At the Automat

PUT your nickels in the slot, twist the ivory-colored knob, and pull out a slice of freshly made apple pie. No wait, no fuss. This one wall -- with its glowing Art Deco letters proclaiming ``Sandwiches,'' ``Beverages,'' ``Desserts,'' and ``Hot Dishes'' -- is all that remains of a gustatory revolution. In the '30s and '40s, New York had dozens of glass- and chrome-trimmed Automats. Now there's only one. But that one still draws lunchtime crowds reminiscent of the famous actresses and depression-era drifters who once twisted these knobs and sat at these tables. Even today, a few New York personalities, like newspaper columnist Jimmy Breslin, frequent the lone Automat at 42nd Street and Third Avenue.

Why do folks keep coming back for the sturdy but unexciting fare at Horn & Hardart's? Dorothy Mannix laughs at the question. It's a little like asking why she brushes her teeth or goes to work.

``We've been coming for as long as they've been here,'' Ms. Mannix says, waving a hand toward her friend across the table. ``We know the help -- they're family.'' After all, she and her companion live right ``upstairs,'' in the high-rise apartments built atop the world's last Automat restaurant.

Faithful customers like Dorothy Mannix are as important to the nostalgic atmosphere here as the mirrored pillars with their strings of tiny winking lights, the white-clad employees, and the ranks and files of little rectangular windows.

``I tell you, I enjoy it because in this kind of business you meet all kinds of people,'' says Eddie Rodino, manager of this sole survivor in Horn & Hardart's long line of automated restaurants. (The company's original Philadelphia Automat is reconstructed at the Smithsonian Institution in Washington.)

From the day two enterprising restaurateurs from Philadelphia, Joseph Horn and Frank Hardart, opened the city's first Automat in 1912, right through the 1950s, the coin-operated eateries drew New Yorkers of every rank and station.

As the '60s came in, styles changed, tastes changed, and the Automat lost its allure. A second wave of fast-food outlets captured a new generation of split-second eaters with assembly-line hamburgers and fries. Horn & Hardart rode that wave, converting their 38 other New York locations into Burger King and Arby's franchises.

Only the Third Avenue location keeps up the company's tradition. And it's a tradition well worth preserving, according to Mr. Rodino, a short, energetic man with slicked-down black hair, who has spent most of a lifetime with Horn & Hardart.

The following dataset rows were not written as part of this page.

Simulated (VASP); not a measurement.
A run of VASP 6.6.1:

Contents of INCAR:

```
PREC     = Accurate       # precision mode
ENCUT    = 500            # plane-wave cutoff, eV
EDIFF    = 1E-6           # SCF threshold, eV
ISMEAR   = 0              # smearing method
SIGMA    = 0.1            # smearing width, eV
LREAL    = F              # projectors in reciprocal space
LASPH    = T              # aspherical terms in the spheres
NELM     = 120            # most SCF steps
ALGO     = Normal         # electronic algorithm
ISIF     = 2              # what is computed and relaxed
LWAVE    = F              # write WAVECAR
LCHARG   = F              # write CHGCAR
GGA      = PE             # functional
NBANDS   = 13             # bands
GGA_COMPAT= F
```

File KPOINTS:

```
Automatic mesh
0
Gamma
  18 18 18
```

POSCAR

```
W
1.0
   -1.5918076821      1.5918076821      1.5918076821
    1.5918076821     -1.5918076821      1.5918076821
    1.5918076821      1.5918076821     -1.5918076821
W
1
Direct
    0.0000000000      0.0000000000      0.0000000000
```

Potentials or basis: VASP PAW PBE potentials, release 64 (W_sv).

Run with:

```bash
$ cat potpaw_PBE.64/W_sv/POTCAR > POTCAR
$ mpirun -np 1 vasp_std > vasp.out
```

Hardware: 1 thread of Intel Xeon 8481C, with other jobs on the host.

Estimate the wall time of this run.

He recalls stepping off the boat onto a New York pier in 1946, a timid 14-year-old newly arrived from Spain with his mother. Where could a young immigrant find part-time work while he attended school to pick up some English? At the Automat, doing ``you name it,'' Rodino says with a smile. Seven years later, he was made a manager, and at one time or another over the last four decades he has supervised ``almost every Automat in New York City -- Brooklyn, Queens, Long Island.''

By anticipating the public's taste for food served quickly and inexpensively, the Automat's creators kept pace with the times. But they didn't foresee the skyrocketing prices of recent decades.

The Automat machines were designed to take amounts ranging from one nickel (for many years the price of a cup of coffee) to three quarters. The company eventually had to opt for tokens, costing 40 cents for coffee and 75 cents for sandwiches.

These days, most patrons ``look at the machines, then go to the cafeteria line'' adjacent to the Automat wall, says Rodino. The exception is summertime, when tourists flock in for the experience of plucking their meals from the little windows. But even in mid-April, when chilly breezes still course through Manhattan's concrete ravines, a few die-hards choose the coin-op tradition.

One oldtimer motions Rodino over to the ornate ``Beverage'' spigots. ``I can't get anything out of it,'' he complains. The manager taps on a panel next to the drink dispenser. It opens up and a steaming cupful is promptly handed through.

The Automat machines are ``just like a car,'' he explains, ``you have to give them tune-ups.'' Various little chutes and cranks and gears need a cleaning ``every so often.''

Ever any complaints about the food behind the windows getting stale?

Mr. Rodino shakes his head vigorously and asserts that there's no stockpiling of sandwiches or other items here. ``We have a person back there who makes it as it's required. All the food sold in the restaurant is prepared here,'' he adds, hinting at the difference between ``fast food'' past and present.

Another difference, as he points out, is employees' length of service. Some of his staff has been here for years. ``They're very responsible, and they rarely call in sick,'' says the manager. You can schedule work a week ahead with no problem, he says, while a Burger King or comparable outlet, with rapid turnover of young workers, is lucky to schedule a day ahead.

Perhaps that's part of the feeling mentioned by longtime customer Mannix.

You look around this place -- with its multicolored cutouts of stars, light bulbs, and miniature Empire State Buildings dangling from the ceiling, the mixed attire of scruffy jeans, knit caps, and gray business suits, the patron calling out ``What say, Tom?'' to a middle-aged ``busboy'' -- and you get the feeling this is a remnant of small-town America right in the middle of trendy Manhattan.

Then you remember Dorothy Mannix saying, ``The food is good, try some!'' and head for that little window with the apple pie inside.